Fig. 176.—Sivatherium restored.

As if to rival these gigantic Mammals, great numbers of Reptiles seem to have lived in the Pliocene period, although they are no longer of the same importance as in the Secondary epoch. Only one of these, however, need occupy our attention, it is the Salamander. The living Salamanders are amphibious Batrachians, with smooth skins, and rarely attaining the length of twenty inches. The Salamander of the Tertiary epoch had the dimensions of a Crocodile; and its discovery opens a pregnant page in the history of geology. The skeleton of this Reptile was long considered to be that of a human victim of the deluge, and was spoken of as “homo diluvii testis.” It required all the efforts of Camper and Cuvier to eradicate this error from the minds of the learned, and probably in the minds of the vulgar it survived them both.

Upon the left bank of the Rhine, not far from Constance, a little above Stein, and near the village of Œningen, in Switzerland, there are some fine quarries of schistose limestone. In consequence of their varied products these quarries have often been described by naturalists; they are of Tertiary age, and were visited, among others, by Horace de Saussure, by whom they are described in the third volume of his “Voyage dans les Alpes.”

In 1725, a large block of stone was found, incrusted in which a skeleton was discovered, remarkably well preserved; and Scheuchzer, a Swiss naturalist of some celebrity, who added to his scientific pursuits the study of theology, was called upon to give his opinion as to the nature of this relic of ancient times. He thought he recognised in the skeleton that of a man. In 1726 he published a description of these fossil remains in the “Philosophical Transactions” of London; and in 1731 he made it the subject of a special dissertation, entitled “Homo diluvii testis”—Man, a witness of the Deluge. This dissertation was accompanied by an engraving of the skeleton. Scheuchzer returned to the subject in another of his works, “Physica Sacra,” saying: “It is certain that this schist contains the half, or nearly so, of the skeleton of a man; that the substance even of the bones, and, what is more, of the flesh and of parts still softer than the flesh, are there incorporated in the stone; in a word, it is one of the rarest relics which we have of that accursed race which was buried under the waters. The figure shows us the contour of the frontal bone, the orbits with the openings which give passage to the great nerves of the fifth pair. We see there the remains of the brain, of the sphenoidal bone, of the roots of the nose, a notable fragment of the maxillary bone, and some vestiges of the liver.”

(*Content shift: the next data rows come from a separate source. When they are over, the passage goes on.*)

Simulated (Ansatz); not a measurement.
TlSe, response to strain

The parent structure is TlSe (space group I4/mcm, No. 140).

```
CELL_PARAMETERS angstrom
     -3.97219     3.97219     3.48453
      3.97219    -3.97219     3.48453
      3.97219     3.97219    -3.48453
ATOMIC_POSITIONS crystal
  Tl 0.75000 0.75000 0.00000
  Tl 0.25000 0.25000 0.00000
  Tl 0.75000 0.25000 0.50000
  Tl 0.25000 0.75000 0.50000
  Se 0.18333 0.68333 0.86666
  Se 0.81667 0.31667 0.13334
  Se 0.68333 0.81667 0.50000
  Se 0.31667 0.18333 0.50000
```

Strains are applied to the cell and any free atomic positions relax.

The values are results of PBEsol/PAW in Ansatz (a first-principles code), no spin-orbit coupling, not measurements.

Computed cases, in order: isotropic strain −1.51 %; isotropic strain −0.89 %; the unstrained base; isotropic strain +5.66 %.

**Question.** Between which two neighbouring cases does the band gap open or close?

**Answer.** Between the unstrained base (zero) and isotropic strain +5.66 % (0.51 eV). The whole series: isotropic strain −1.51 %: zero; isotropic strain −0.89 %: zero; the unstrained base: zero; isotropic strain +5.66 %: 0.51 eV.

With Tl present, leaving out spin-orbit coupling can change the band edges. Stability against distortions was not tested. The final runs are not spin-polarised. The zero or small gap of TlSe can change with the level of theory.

And our pious author exclaims, this time taking the lyrical form—

“Betrübtes Beingerüst von einem altem Sünder
Erweiche, Stein, das Herz der neuen Bosheitskinder!”

“O deplorable skeleton of an accursed ancient,
Mayst thou soften the hearts of the late children of wickedness!”

The reader has before him the fossil of the Œningen schist ([Fig. 177]). It is obviously impossible to see in this skeleton what the enthusiastic savant wished to perceive. And we can form an idea from this instance, of the errors to which a preconceived idea, blindly followed, may sometimes lead. How a naturalist of such eminence as Scheuchzer could have perceived in this enormous head, and in these upper members, the least resemblance to the osseous parts of a man is incomprehensible!